Both Bodin and Hobbes defended the need for one single unified authority, which should be accepted by all and against which no group or individual could raise the objection of any earlier rights to independence or resistance. Rights were what the State granted, compatible with the unity of the State and keeping of peace and order within it.
There could be only one power within the community, they urged, which could not be limited, or divided and shared. Bodin’s sovereign was, however, subject to four limitations.
Firstly, as the king did not possess supermundane sovereignty, God was above him.
Secondly, the supreme power of the king over his subjects was “subordinated” to “the law of God and nature,” that is, to the requirements of the moral order.
Thirdly, the French King could not modify the succession or any part of public domain, and, finally, the king could not touch private property. But these limitations, Bodin maintained, did not limit the power of the king over the body-politic.
His assertion that the Prince was the image of God meant that he was a sovereign living person and his authority transcended the whole political community just as God transcended the cosmos.
He said either sovereignty meant nothing or it meant supreme power ruling over the entire body-politic. He thus defined sovereignty as “a power supreme over citizens and subjects, itself not bound by the laws.” It gave orders and received orders from none.
In this way, the concept of sovereignty took a definite form at the moment when absolute monarchy was beginning to make its appearance in Europe. With Thomas Hobbes it reached its perfection when the sovereign power of the king was held to be natural and inalienable. His whole idea was to establish that the king possessed a natural and inalienable right to rule over his subjects.
Once the people had agreed upon the fundamental law of the kingdom, and given the king and his descendant’s power over them, they were deprived of any right to govern them, and the full natural right to rule the body-politic resided in the person of the king whose authority was absolute and indivisible.
Sovereignty and the Modern Democratic State:
Later, people began to realise that the king was a part of the governmental machine and, accordingly, an agent rather than a master, and, as such, he possessed subordinate and delegated authority, which could be revoked at the will of the master, the people.
It was a protest against absolute monarchy. It began with John Locke, an English political philosopher, who justified the Glorious Revolution (1688), and found its fullest expression in the French Revolution.
The French Revolution made the people sovereign, “and not only transferred to it,” as Soltau remarks, “all the attributes of the old monarchy of divine right but removed all limitations, on the ground that the people, when governing itself, had no need to restrict its authority.”
The State, in its corporate capacity, was, thus, endowed with all the attributes of sovereignty which the monarch previously possessed. Two factors reinforced the absolutism of the new democratic State. One was nationalism which added the claims of the nation to those of the sovereign people.

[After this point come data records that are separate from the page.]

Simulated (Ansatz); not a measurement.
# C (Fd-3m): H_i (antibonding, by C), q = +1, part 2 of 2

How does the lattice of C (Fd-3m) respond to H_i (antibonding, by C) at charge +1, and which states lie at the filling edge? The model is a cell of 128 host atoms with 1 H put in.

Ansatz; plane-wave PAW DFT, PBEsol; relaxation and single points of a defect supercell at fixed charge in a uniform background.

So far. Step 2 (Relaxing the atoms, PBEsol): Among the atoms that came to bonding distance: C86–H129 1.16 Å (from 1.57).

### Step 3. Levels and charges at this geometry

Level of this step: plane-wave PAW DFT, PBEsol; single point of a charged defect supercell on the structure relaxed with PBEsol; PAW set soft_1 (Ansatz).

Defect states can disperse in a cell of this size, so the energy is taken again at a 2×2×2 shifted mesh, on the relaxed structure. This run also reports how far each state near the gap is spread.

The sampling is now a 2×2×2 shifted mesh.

The national State claimed not only unlimited authority at home over its members, but also the right to expand abroad at the expense of others. The second factor was the enormous increase in the province of the State following the Industrial Revolution.
The activities of the State were not only limited to protection, administration and dispensation of justice, but it became “an organiser of economic life, an educator, an agent in practically every aspect of the collective existence.”
This meant an ever-increasing “mass of legislation and a great increase in the importance of the State as supreme law-maker, thus reinforcing the dogma of sovereignty, by giving it a much wider field of application.”
Rousseau. The concept of popular sovereignty and the identification of the people with the State was actually the result of the teachings of Rousseau, which he had propagated thirty years before the French Revolution.
Rousseau made popular sovereignty the doctrine of individual freedom, but the myth of the General Will, which was “always right,” made of it a vindication of much more comprehensive State power than any previous political thinker had offered since Plato. Rousseau injected into the nascent modem democracies a notion of sovereignty which was destructive of democracy and pointed towards the totalitarian State.
People and the State having become one the personality of the individual is merged in the social whole, for it is only the power of the State which makes the freedom of its members. Rousseau asserted that the will of the State is the will of the individual in so far as he has accepted this identification of himself with the community. His real self, his real will becomes part of the common or General Will for the common good.
If he does not agree what the General Will consents for him, he pursues selfish ends and the General Will can compel him to agree and by doing so he is forced to be free. Thus, the mystical operations of the General Will create conditions of unheard absolutism. Rousseau’s State was the Leviathan of Hobbes, crowned with the General Will instead of the crown of absolute monarchs who were described as tyrants.
Hegel. The theory of sovereignty, as initiated by Rousseau, was given its complete and coherent form by Hegel, the German political thinker, who made it more definitely philosophical and metaphysical. “The State,” he said, “is ‘perfected rationality’, the eternal and necessary essence of spirit, the rational in itself and for itself, an absolute fixed end in itself.”
In this way, Hegel completely identifies the State with society and asserts that only in and through the State does the individual receive what makes life worth living, without it he is nothing.
Consequently, the rights of the State are unlimited, legally as a matter of fact and morally as a matter of right, and the individual lives in order to make his contribution to the common life of the State. He must be prepared to enjoy and sacrifice what the good of the common life of the State either grants him or demands from him.
The State being not the agent of society, it does not exist for the performance of some specific purposes and with clearly defined functions. The State, for Hegel, is the supreme community and organised moral life is only possible within the State. It is the source of morality and of all civilised existence.
Austin and the Pluralists:
The legal theory of sovereignty received its logical analysis at the hands of John Austin, an English jurist. Austin’s conclusions formed the basis of the prevailing systems of jurisprudence and they exercised immense influence on political thought in England and the United States of America. Till recently, sovereignty has been viewed as absolute internal sovereignty and complete external independence.
The Pluralists, the recent school of thought, reject outright the concept of absolute authority of the State and plead for division of sovereignty between the State and various other associations present within its territorial limits.
They regard the State as an association like various other associations with a specific purpose to perform. The functions of the State are well-defined and it has no rightful claim to eminence. The Pluralists, in brief, maintain that sovereignty is divisible and the State is not supreme and unlimited in its authority.